A Review of:
Bundy, M. L., & Wasserman, P. (1968). Professionalism reconsidered. College & Research Libraries, 29(1), 5-26. https://doi.org/10.5860/crl_29_01_5
Objective – In their 1968 editorial for College & Research Libraries, Mary Lee Bundy and Paul Wasserman interrogated the nature of librarianship as a profession. They describe what they see as the limits of contemporary practice and offer ways forward for those concerned with the status of librarians.
Design – The article offers an analysis of the question, making use of selected contemporary literature on American librarianship, rather than empirical research or a literature review.
Setting – Bundy and Wasserman locate their critique in the daily work of academic librarians. Their descriptions are based on their own observations.
Subjects – The authors focus on “the real world in which librarians practice” rather than “abstract academic terms” (p. 7). Their subjects are library workers who, by virtue of the MLS, are identified as professionals in the library workplace. Bundy and Wasserman note that these library workers “often spend considerable time being concerned about whether or not they are truly professional” and go on to take up these concerns themselves (p. 5).
Methods – Bundy and Wasserman compare librarianship to “what is customarily considered to constitute professional behavior” (p. 7). Their comparison is structured through an analysis of three categories of professional relationships: librarian to client, librarian to institution, and librarian to professional association. This taxonomy of relationships is their own; the authors do not refer to analyses of professionalism in other disciplines such as nursing, social work, or education, fields where similar questions have arisen. The authors describe each of these professional relationships in turn through their own observations as a professor and Dean of the library program at the University of Maryland.

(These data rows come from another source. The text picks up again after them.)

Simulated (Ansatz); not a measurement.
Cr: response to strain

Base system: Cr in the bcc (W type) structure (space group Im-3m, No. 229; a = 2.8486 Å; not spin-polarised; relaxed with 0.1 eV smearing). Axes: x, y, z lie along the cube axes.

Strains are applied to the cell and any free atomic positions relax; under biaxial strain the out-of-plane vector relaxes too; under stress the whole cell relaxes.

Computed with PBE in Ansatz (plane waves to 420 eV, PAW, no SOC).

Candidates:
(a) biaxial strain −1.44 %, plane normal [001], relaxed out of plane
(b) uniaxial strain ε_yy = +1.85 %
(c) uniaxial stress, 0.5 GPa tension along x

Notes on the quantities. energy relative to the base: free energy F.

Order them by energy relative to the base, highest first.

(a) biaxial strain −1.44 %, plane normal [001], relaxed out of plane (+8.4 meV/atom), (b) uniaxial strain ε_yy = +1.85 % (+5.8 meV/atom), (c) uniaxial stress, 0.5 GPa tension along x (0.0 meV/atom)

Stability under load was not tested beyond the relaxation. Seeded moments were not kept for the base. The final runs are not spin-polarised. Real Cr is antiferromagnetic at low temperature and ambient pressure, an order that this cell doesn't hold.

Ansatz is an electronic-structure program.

Main Results – Bundy and Wasserman argue that librarianship does not meet the threshold for professional behaviour in any of these three categories of practice. The relationship between the client and the professional requires expertise: “the professional knows” (p. 8). According to the authors, most reference transactions involve questions that “would not overtax the capacity of any reasonably intelligent college graduate after a minimum period of on-the-job training” while an “essential timidity” prevents them from clearly stating what they do know (p. 8). Given this, the relationship with the client can never be professional: the client knows as much as or more than the librarian. Bundy and Wasserman make an exception for children’s librarians, arguing that their clientele benefits from the “close control of the content of collections to reflect excellence” (p. 9). Otherwise, librarians are “in awe” of both the expanding bibliographic universe and the “growing sophistication of middle-class readers” (p. 9). Unless librarians understand themselves to be experts, and engage as experts with their clients, they cannot be professionals.
Professionals also see themselves as superior to their institution, struggling against “institutional authority which attempts to influence [their] behavior and performance norms” (p. 14). The professional resists disciplinary mechanisms that force workers to conform to institutional norms, maintaining authority over their own work. In Bundy and Wasserman’s view, librarians instead display “rigid adherence to bureaucratic ritual” where “the intellectual and professional design is sacrificed upon the altar of economic and efficient work procedures” (p. 15). Librarians focus on the efficient completion of narrowly defined tasks that enable compliance with institutional demands instead of placing their relationships with clients at the center of their professional life. Library administrators encourage this restriction on the status of their employees. The authors argue that the librarian who attempts to maintain a professional relationship “is seen as a prima donna, impatient with necessary work routines, unwilling to help out in emergencies, a waster of time spent in idle conversation with his clientele about their work--renegade and spoiled” (p. 16). Acting “like a professional” is incompatible with the ways librarians normally relate within the larger institution.
Finally, professional status requires professional associations. These associations should ensure the quality of education in professional programs while facilitating the growth of connections between professional librarians. Again, librarianship fails: its professional association is guilty of “accrediting and re-accrediting programs of doubtful merit thereby giving its imprimatur to schools very distant from any ideal or even advanced attainment” (p. 21). When it gathers librarians together at annual meetings, those committees “consist of members explaining why they have failed to complete assignments or committees which deliberate weightily the means for perpetuating themselves instead of considering the purpose or program, or still others which consume hour after hour preoccupied with minutiae” in organizations that are reduced to “the associational excesses of the ritual, the routine, and the social” (p. 23).
Conclusion – For Bundy and Wasserman, librarianship fails to qualify as a profession because the field cannot lay claim to a particular area of expertise, slavishly follows the rules of the institutions in which it is embedded, and is governed by professional associations that fail to ensure the rigor of professional education while reducing relationship-building to the reproduction of the association itself. Unless the field works to become more thoroughly professional, they argue, librarianship cannot advance or innovate, doomed to “not only decline rapidly, but ultimately face obsolescence” (p. 25).